An Anne Arundel County judge has certified ground lease holders as a class of plaintiffs in the legal challenge to the 2007 ground rent reform laws, opening up the possibility that thousands of ground lease owners could seek several hundred million dollars from the state if they win their case.
The lawsuit claims the legislation made ground rent leases worthless, amounting to an unconstitutional seizure of private property for public use without compensation to the lease holders. In addition to seeking payment from the state, the lawsuit argues that the laws are unconstitutional.
Anne Arundel County Circuit Judge Paul F. Harris Jr. issued his ruling creating a class on May 24.
"The significance of it is that now we speak on behalf of all of the lease holders," said Edward J. Meehan, lawyer for the plaintiffs who filed suit two and one-half years ago.
"We now speak for everybody, not just a few plaintiffs," he said.
Exactly how many people that might be is unclear. The number of ground leases is unknown, but is estimated to be between 116,000 and 212,000. Their value could exceed $400 million. In these leases, thousands of homeowners in Baltimore City and Baltimore and Anne Arundel counties pay rent on the land beneath their homes, unless they buy out the leases from the land owner.
Raquel Guillory, spokeswoman for the Attorney General's Office, which is representing the state, said the office would not comment on the pending case.
The ground rent system dates to Colonial times. Under the old laws, a ground lease holder could eject a tenant, seize the house, sell it and keep the proceeds if ground rent was not paid. The General Assembly adopted new laws in the spring of 2007 in the wake of a series of articles in The Baltimore Sun that showed that a small group of investors had used the old laws to seize hundreds of houses in Baltimore when pittances in rent went unpaid.
The reform bills abolished the legal process used to seize homes, banned the creation of new ground rents and mandated that ground lease holders register their leases with the state by September or lose them.

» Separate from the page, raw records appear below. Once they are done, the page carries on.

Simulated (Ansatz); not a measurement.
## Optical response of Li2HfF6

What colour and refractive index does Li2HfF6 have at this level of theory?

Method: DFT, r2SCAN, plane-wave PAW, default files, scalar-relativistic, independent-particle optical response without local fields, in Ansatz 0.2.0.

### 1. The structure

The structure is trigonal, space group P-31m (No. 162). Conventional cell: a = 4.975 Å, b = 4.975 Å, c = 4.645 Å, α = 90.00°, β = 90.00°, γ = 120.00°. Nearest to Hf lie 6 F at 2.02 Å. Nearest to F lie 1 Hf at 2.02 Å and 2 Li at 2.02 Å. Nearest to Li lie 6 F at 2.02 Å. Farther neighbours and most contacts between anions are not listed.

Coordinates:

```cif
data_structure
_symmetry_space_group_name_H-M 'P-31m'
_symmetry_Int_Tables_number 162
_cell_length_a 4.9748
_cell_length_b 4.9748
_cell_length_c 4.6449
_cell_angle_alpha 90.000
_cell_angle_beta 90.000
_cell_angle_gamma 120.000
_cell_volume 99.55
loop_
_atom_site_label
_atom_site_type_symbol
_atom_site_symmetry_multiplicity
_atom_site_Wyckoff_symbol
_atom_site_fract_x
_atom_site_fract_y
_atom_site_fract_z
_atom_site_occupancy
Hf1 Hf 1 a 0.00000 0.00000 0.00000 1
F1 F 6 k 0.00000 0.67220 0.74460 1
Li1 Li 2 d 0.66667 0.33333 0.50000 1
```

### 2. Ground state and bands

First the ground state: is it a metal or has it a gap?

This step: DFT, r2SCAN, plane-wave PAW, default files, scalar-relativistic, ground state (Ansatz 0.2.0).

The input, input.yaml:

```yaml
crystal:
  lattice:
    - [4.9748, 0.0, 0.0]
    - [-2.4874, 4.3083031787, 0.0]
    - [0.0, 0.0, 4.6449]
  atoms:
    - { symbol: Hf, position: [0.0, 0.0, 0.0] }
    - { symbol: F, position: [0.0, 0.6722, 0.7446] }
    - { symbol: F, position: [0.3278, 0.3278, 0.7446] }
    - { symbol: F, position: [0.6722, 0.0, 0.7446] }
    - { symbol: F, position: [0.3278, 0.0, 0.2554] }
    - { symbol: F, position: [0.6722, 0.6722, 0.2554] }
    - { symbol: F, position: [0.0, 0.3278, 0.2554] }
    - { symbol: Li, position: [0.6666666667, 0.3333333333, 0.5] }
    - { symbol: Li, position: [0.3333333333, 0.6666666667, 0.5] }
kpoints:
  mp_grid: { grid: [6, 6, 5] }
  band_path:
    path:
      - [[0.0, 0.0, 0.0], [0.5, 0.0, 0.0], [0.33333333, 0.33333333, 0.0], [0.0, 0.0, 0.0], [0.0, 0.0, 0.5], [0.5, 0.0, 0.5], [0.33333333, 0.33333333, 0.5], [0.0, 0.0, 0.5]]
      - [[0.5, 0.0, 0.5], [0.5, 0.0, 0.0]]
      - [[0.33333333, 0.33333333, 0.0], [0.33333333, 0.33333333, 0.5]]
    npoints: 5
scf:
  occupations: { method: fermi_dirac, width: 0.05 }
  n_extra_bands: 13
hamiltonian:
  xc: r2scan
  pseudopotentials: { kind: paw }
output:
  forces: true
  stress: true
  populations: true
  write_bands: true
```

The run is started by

But the lawsuit maintains that the new laws created a process that makes collecting unpaid ground rents uneconomical, turns what was once a fairly safe investment worthless, and has the state meddling in the contract between a lease holder and tenant.
The registry is the subject of a separate legal challenge.
In the spring, lawyers for the state, arguing that lease situations vary, had told Harris they wanted to investigate further to find out whether a class should be certified.
But in his five-page ruling, Harris sided with the plaintiffs. He wrote that their general claims rely on arguing that the new laws have "drastically lowered the value of a particular type of real property interest."
The "case boils down to the contention that, by making it much harder, and in fact uneconomical, for owners of ground leaseholds to enforce, if need be, their right to collect ground rent, the State, in enacting the statutory scheme in question, has effectively gutted the value of ground leaseholds throughout Maryland," Harris wrote.
All lease holders will have the opportunity to opt out of the class. No trial date has been set. However, in November, three years after the lawsuit was filed, Harris is scheduled to hear more pretrial motions.